SAN FRANCISCO (CN) - "Just walk around and find what speaks to you."
Though given sincerely, the advice Saturday might have felt flippant stacked against the long queue of people awaiting their turn at the information booth during the first week of the San Francisco Museum of Modern Art's much-anticipated reopening.
It proved useful armor, however, against the urge to run around from famous work to famous work, like a tourist trying to get in all the sites in a day.
In addition to setting the tone for a slower course, the advice prioritized the personal journey over the critical consensus.
Perhaps modern art's reputation as angst-ridden and willfully incomprehensible precedes it. Perhaps because art museums prove breeding grounds for individuals in designer eyewear standing around saying patently pretentious things, people tend not to think of these museums as necessarily fun.
But the newly renovated and finally reopened SFMOMA challenges this notion.
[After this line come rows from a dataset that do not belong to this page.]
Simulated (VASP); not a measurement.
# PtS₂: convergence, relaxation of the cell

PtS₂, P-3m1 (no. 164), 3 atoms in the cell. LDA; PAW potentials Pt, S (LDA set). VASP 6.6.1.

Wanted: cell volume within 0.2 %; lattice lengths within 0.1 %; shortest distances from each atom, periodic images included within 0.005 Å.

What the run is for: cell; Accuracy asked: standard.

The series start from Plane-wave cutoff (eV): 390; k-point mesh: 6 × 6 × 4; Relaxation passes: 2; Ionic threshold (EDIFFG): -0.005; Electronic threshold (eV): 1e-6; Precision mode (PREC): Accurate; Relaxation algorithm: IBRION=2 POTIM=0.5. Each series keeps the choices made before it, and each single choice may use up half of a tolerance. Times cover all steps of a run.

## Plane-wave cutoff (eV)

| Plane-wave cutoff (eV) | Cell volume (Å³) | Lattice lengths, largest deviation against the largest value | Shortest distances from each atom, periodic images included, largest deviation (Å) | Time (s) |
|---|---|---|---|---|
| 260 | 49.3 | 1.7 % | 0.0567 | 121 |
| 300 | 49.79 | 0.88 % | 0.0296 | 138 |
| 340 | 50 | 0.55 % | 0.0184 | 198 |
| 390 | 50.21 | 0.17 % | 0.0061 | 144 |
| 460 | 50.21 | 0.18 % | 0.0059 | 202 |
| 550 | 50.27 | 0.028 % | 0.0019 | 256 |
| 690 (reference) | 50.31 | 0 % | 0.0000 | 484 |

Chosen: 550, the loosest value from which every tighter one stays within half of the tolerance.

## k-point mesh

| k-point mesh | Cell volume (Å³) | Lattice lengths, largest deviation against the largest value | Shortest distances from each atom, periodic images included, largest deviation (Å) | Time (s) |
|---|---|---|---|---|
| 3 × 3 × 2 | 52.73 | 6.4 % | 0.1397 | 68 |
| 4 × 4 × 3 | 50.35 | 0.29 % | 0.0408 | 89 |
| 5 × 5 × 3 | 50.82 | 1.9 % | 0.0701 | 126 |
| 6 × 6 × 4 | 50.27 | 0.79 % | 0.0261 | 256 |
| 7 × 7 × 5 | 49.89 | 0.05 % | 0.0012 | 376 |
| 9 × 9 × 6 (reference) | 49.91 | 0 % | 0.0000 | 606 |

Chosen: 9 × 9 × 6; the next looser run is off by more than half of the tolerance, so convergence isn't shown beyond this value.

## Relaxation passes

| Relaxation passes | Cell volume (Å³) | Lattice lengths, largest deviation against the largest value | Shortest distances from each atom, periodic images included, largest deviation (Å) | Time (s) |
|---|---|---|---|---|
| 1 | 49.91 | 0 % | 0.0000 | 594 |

There is a simplicity in just walking around and finding things that speak to you.
It also reveals what places such as the SFMOMA are supposed to be. Not arenas for intellectual show-offs. Not proving grounds for the initiated, or classroom crucibles. Rather they are playgrounds. Places to have fun.
The comprehensive renovation process precipitating this month's reopening shut down the West Coast's most iconic modern art museum for three years.
Norwegian architectural firm Snohetta led the 235,000-square-foot expansion, which entailed appropriating one of the city's historic firehouses and doubling the amount of space available for art presentation, while offering about six times as much public space as the previous.
A large-scale vertical garden wall new to the museum is also now the city's largest.
"The space feels the same as it used to, but it's gotten better," said Gabriella Giuliani, an SFMOMA worker who was also on staff 10 years ago. "I think the theme of the museum is boundaryless, and it works because you start at the base and you just expand outwards."
The architects said they wanted to preserve SFMOMA's straightforward feel and gridlike layout on the first couple of floors, while building both up and out from it as the seven-story building ascends.
Though meant to encourage a sense of meandering — allowing museumgoers to flow from room to room, floor to floor and exhibit to exhibit — some found the layout disorienting.
"It was greatly expanded, but I found it very confusing," Manuel Eruiti said. "It was too hard to find the stairs."
Others seemed to enjoy the building's purposeful, at-times bewildering oddities, similar to the deceptive grid of San Francisco's own streets.
"The visitor should sense that the building is inspired by one of the great cities of the world, San Francisco," said Craig Dykers, founding partner of Snohetta.
Cameron Woodward, a member of the museum who lives in Oakland, said the expansion facilitates access to the entire collection.
"To me, it's not so much the individual works, but the collection as a whole and watching culture shift as you make your way through it," Woodward said.